"Vesta Gul is a widow living in a tiny town in coastal New England. When she stumbles upon a mysterious note in the woods that says, 'Her name was Magda. Nobody will ever know who killed her. It wasn't me. Here is her body' with no dead body in sight, she sets off to solve the case. What follows is a creepy, haunting, uncomfortable story about a woman dealing with grief and how we as people determine truth. I can say with confidence I'd be really uneasy if Mrs. Gul was my neighbor. I'll just leave it at that... and make sure, if you read this book at night, you leave a night light on before you go to sleep. This is absolutely Moshfegh at her finest."
From one of our most ceaselessly provocative literary talents, a novel of haunting metaphysical suspense about an elderly widow whose life is upturned when she finds an ominous note on a walk in the woods.
While on her daily walk with her dog in a secluded woods, a woman comes across a note, handwritten and carefully pinned to the ground by stones. “Her name was Magda. Nobody will ever know who killed her. It wasn’t me. Here is her dead body.” But there is no dead body. Our narrator is deeply shaken; she has no idea what to make of this. She is new to this area, alone after the death of her husband, and she knows no one.

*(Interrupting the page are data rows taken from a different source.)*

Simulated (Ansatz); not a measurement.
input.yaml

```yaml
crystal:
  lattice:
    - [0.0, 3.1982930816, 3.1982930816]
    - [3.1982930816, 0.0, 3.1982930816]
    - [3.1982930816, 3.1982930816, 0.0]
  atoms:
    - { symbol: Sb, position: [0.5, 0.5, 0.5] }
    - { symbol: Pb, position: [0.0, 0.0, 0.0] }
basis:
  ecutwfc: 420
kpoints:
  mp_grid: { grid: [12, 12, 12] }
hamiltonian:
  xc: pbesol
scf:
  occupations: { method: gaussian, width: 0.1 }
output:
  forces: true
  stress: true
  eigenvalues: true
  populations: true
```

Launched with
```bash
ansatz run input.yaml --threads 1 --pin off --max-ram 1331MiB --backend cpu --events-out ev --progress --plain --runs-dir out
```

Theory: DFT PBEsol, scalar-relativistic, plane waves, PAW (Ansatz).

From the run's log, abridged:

Becoming obsessed with solving this mystery, our narrator imagines who Magda was and how she met her fate. With very little to go on, she invents a list of murder suspects and possible motives for the crime. Oddly, her suppositions begin to find correspondences in the real world, and with mounting excitement and dread, the fog of mystery starts to fade into menacing certainty. As her investigation widens, strange dissonances accrue, perhaps associated with the darkness in her own past; we must face the prospect that there is either an innocent explanation for all this or a much more sinister one.
A triumphant blend of horror, suspense, and pitch-black comedy, Death in Her Hands asks us to consider how the stories we tell ourselves both reflect the truth and keep us blind to it. Once again, we are in the hands of a narrator whose unreliability is well earned, and the stakes have never been higher.